Claiming a U.S. wireless industry first, Verizon, Ericsson, and Qualcomm Technologies, Inc., a subsidiary of Qualcomm Incorporated, on Aug. 2 announced that the companies jointly reached an astounding 953 Mbps (just under 1 gigabyte per second) in a joint commercial network deployment in Boca Raton, Florida. While lab tests have shown comparable speeds in recent months, this is the fastest announced speed achieved in a real-world, dynamic network environment leveraging Licensed Assisted Access (LAA) technologym, say the companies.

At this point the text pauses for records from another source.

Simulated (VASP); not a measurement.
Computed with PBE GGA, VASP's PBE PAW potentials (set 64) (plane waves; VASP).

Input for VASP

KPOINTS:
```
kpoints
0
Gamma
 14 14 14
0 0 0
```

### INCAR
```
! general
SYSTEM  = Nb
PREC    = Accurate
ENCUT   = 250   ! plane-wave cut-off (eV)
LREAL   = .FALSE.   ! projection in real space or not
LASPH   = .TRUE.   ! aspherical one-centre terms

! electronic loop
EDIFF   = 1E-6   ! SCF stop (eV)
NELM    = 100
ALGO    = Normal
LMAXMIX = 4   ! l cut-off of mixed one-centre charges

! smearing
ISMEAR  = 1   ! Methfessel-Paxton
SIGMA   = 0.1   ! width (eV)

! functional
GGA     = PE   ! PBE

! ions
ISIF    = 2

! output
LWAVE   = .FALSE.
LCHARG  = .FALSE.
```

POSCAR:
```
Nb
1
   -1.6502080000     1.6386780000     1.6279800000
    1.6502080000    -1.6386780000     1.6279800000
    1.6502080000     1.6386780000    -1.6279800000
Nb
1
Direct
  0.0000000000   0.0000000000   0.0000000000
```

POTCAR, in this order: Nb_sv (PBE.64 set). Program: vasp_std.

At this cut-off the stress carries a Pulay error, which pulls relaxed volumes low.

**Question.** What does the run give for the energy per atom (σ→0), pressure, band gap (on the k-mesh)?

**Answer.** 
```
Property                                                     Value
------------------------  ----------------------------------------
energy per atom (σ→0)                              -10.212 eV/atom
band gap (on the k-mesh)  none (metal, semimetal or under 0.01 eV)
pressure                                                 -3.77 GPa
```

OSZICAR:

To reach gigabit class speeds, for the demo Verizon used a combination of licensed and unlicensed spectrum for the first time. This four carrier aggregation uses LAA (License Assisted Access) to combine Verizon's spectrum holdings with unlicensed spectrum, which takes advantage of spectrum where home and commercial Wi-Fi technologies exist. In addition to four channel carrier aggregation, other technological advancements include: 4x4 MIMO (multiple in, multiple out) which uses multiple antennae at the cell tower and on consumers' devices to optimize data speeds; 256 QAM which enables customer devices and the network to exchange information in large amounts, delivering more bits of data in each transmission, significantly enhancing data speeds.
According to a press release, "the demonstration used all commercially available Verizon network components including a cell site, hardware, software, and backhaul. Riding on the backbone of Verizon's most reliable network infrastructure, Ericsson provided the most advanced remote radio head in the industry. The micro Radio 2205 for LAA, designed for unlicensed spectrum use, provides small dimensions, flexible mounting and superior performance, and is a component of the Ericsson Radio System, an end-to-end modular radio network portfolio of hardware and software designed to fit all site types and traffic scenarios as networks grow in scale and complexity on the road to 5G. Qualcomm Technologies provided a Qualcomm Snapdragon 835 mobile platform test device, with Gigabit LTE capability thanks to the integrated Snapdragon X16 LTE modem."
"These technologies produce record speeds for wireless technology and we are proud to be leading the way to commercialization with such strong partnerships," said Joakim Sorelius, Head of Product Area Network Systems at Ericsson.
"It is exciting to see Gigabit LTE momentum globally and in the U.S., especially as we move closer to a 5G world. With leading operators and infrastructure vendors like Verizon and Ericsson, we will continue to develop and deploy innovative technologies to power future networks and devices," added Mike Finley, SVP & President, Qualcomm North America.
Verizon notes that it was the first national wireless provider to introduce 4G LTE speeds in 2010, spurring an ecosystem of video viewing and data sharing at a pace not realized before. Since that time, Verizon and its partners have continued to evolve the 4G LTE network, enabling it to carry more robust applications and solutions for consumers, enterprise customers and government agencies.
"Today's milestone is a great example of our approach to new technology - we deploy the latest capabilities reliably and in real-world environments, not just in a lab," said Nicola Palmer, Chief Wireless Network Officer for Verizon. "By continuing to deploy the latest technologies on our 4G LTE Advanced network, we pave the way for better and faster performance for the things our customers do now, and provide the groundwork for our future advancements."
As further noted by Verizon, "a combination of the latest 4G LTE wireless technologies is required to reach these industry-leading speeds. Carrier aggregation, a key technological advancement, bands multiple spectrum channels together to allow data to flow more efficiently resulting in dramatically faster peak speeds. Verizon led the industry last summer when it launched LTE Advanced with two channel carrier aggregation nationally and has completed deployment of three channel carrier aggregation using its licensed spectrum."